Once a church, a mosque and now a museum, this treasure from the Byzantine and Ottoman empires remains one of the world’s most fascinating structures
With its giant dome, towering minarets and buttresses, the splendour of Hagia Sophia dominates Istanbul’s skyline, and decades on, remains a key attraction for any visitor to Istanbul. Commissioned by Emperor Justinian (527-565 AD), one of the early rulers of the Byzantium empire (330-1453 AD), the Hagia Sophia (its name translates as ‘Shrine of the Holy of God’), was built by Anthemius of Tralles, a geometer and architect, and architect Isidorus of Miletus in six short years. Completed in 537 AD, the monument remains Emperor Justinian’s crowning architectural achievement. No expense was spared for its construction, blocks of marble were imported from Egypt and Italy, forty thousand pounds of silver used to decorate the sanctuary, 40 arched windows were built around the acrade at the base of its 105-ft main dome, supported by curved triangle vaults that was flanked by two other semi domes.
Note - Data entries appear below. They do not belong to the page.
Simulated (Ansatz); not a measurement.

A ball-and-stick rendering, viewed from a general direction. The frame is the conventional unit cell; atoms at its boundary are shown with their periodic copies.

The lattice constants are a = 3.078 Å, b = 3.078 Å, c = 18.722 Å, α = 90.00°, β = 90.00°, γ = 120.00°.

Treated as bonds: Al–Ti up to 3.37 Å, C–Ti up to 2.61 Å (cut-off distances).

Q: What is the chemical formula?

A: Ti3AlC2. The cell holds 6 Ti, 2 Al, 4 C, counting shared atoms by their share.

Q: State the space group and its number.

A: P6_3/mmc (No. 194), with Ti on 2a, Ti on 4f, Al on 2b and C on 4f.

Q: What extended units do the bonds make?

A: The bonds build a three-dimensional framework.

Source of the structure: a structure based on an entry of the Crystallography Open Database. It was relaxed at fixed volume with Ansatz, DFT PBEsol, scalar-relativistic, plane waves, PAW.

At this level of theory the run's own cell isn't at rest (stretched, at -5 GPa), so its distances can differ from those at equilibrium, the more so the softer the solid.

For almost a thousand years, the Hagia Sophia was considered the seat of the Orthodox patriarch, its splendid mosiacs (most of them now lost) – added from the 9th century – depicted the history of the Byzantine empire right up to the 14th century. When Constantinople was conquered by Ottoman Sultan Mehmed II in 1453, he turned it into a mosque which he reanamed Ayasofya while allowing Christian mosaics of the Virgin Mary and seraphs to remain. However, over the centuries as a mosque, the Christian alter, bells and sacrificial vessels were removed, while four 200 feet tall minarets were added at each corner during the 15th century and the interiors adorned with gold mosiacs and decorations, many still visible today. In 1934, the Hagia Sofia was declared by Turkey’s first president Mustafa Kemal Atatürk as a museum and a “monument for all civilization” making it the world's first mosque to be turned into a museum.
Attracting millions of visitors a year, stepping inside the Hagia Sophia is akin to stepping into a time capsule. Every detail tells a piece of its rich history, all around, the magnificent Byzantine mosaics – portraying everything from Emperor Leo VI on his knees before Christ, Mother Mary with baby Jesus on her lap – compell the individual to look a little closer. The circular pattern on the floor marks the spot where Byzantine emperors were crowned. The wood used to construct the Imperial Gate reserved for the emperor and his family is rumoured to be from Noah’s Ark. But perhaps, the most awe-inspiring moment arrives when you stand under the massive dome with its beautifully intact seraphim, as the light streams through its 40 arched windows, and look up at the large Arabic calligraphy work by Kazasker Mustafa Izzet Efendi. The combination of Hagia Sophia’s grandoise structure, the centuries of history and religon that have passed throught its walls; there is literally no other place in the world quite like it.